CS129 / Project 2 / Image Blending

Do you know that Bill Gates is a cat lover? (Ok. Maybe he isn't. But Einstein indeed is.)

Overview

In this project, a gradient domain image blending method has been implemented and tested. Three extra composites have been created to demonstrate the implementation and illustrate its shortcomings. A Laplacian Pyramid method has also been implemented and compared with the gradient domain method.

Implementation

Gradient domain method

The intuition behind the gradient domain method is that when combining two images that could pontentially differ a lot in terms of the overall intensity, instead of trying to preserve the original intensities of the source pixels, we try to preserve the gradients so that the source image may blend into the target image more smoothly. This intuition could be formulated as solving a system of equations, where an equation puts a constrain on one of the pixels in the result image so that:

  1. if that pixel is not covered by the mask, then the value of the pixel equals the value of the corresponding pixel in the target image
  2. otherwise, the sum of the difference between that pixel and each of his four neighbors are the same as the sum of the difference between the corresponding pixel in the source image and its four neighbors in the source image

Solving this system of equations will yield an array of pixels for the result image. When implemented in matlab, the matlab function sparse is used to construct the matrix A that corresponds to the system of equations. To construct A, two vectors are created to represent the row index and column index of the possibly non-zero elements respectively. To create the row index vector, a vector has been created to hold the consecutive number sequence from 1 to the number of pixels in the image, and then repmat is called to replicate it for 5 times. The resulted matrix is then collapsed to get the row index vector. This is because for each pixel in the image, there are at most 5 unknown elements in its corresponding equation. Similarly, the column index vector is created by first creating a vector that has the same length as the number of pixels in the image, replicating the vector, shifting the resulted vectors to get the column positions of the surrounding pixels for each pixel, and finally collapsing the matrix to get a column index vector. The value for the elements indexed by the row index vector and column index vector can also be obtained in a similar fashion. This way, the matrix A can be constructed efficiently, and it takes perhaps less than one second for the program to process each test image. The vector b that represents the solution for the system of equations is constructed directly by copying the non-masked pixels from the target image and calculating the masked pixels by taking the sum of differences between the corresponding source pixel and its neighbors.

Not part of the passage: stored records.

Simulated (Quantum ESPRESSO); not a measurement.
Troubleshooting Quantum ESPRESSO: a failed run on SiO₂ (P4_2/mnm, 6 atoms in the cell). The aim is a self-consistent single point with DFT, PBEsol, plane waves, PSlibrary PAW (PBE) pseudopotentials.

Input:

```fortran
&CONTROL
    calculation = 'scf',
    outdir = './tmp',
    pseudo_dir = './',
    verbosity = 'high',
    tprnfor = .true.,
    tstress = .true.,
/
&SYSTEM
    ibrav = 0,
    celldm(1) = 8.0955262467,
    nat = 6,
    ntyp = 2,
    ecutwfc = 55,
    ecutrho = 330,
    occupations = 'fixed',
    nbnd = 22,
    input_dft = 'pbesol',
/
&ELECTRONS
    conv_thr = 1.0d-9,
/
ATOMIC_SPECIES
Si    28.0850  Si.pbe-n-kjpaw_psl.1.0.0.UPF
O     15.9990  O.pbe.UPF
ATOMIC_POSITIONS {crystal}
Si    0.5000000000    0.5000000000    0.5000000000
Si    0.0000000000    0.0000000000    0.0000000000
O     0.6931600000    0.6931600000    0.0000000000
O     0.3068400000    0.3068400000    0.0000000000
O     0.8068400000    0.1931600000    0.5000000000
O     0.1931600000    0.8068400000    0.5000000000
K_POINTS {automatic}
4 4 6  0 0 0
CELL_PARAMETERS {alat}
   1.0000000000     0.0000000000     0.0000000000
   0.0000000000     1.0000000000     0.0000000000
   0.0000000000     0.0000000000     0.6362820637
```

In addition, the boundary rows and columns of the images have been identified in the implementation so that the program will only consider three neighbors for a pixel that is on the image boundary instead of having an out of boundary error or mistakenly taking the first pixel from the next row as the right neighbor of a rightmost pixel.

Laplacian Pyramid method

In the implementation of the Laplacian Pyramid method, two Laplacian pyramids are constructed for the source and the target image respectively. The two pyramids are then blended based on a corresponding Gaussian pyramid for the mask. To construct the blended image, the algorithm starts from the top level in the blended Laplacian pyramid, combines the top most two levels, takes the combined image to combine it with the third level image, and so on, until all the levels in the blended Laplacian pyramid have been combined to produce the blended image. I have experimented with different sizes for the Gaussian filter, and the final parameter is 20. The Laplacian pyramids have 20 levels.

Results

Target Mask Source Copy and Paste Gradient domain Laplacian Pyramid

Comparison of the two methods

When the cat is positioned next to the dark night sky, it is turned into a black, shadowy cat..

Gradient domain image blending actually does a good job for most of the images tested. One downside is that the color of the source image could be easily influenced by the color of the surrounding target image pixels, which may result in highly undesirable effect (like the shadowy cat on the left).

One of the advantage of Laplacian Pyramid is that it preserves the color of the source image. For the chipmunk composite, the Laplacian Pyramid method has a significantly better effect than the gradient domain method. This property may not always be desirable, though. For the Bill Gates composite, I personally think that though the gradient method has changed the color of the source image, it is actually make it look better as the lighting condition on the cat seems to be closer to that of the office.

Another property of Laplacian Pyramid method is that the effect depends on the size of the Gaussian filter, but not monotonically. If the size of the filter is too small, you might get clear boundary between the source and the target image. If the size of the filter is too large, you might get artifacts at the positions of the boundary of the source image (like in the bear image and the plane image).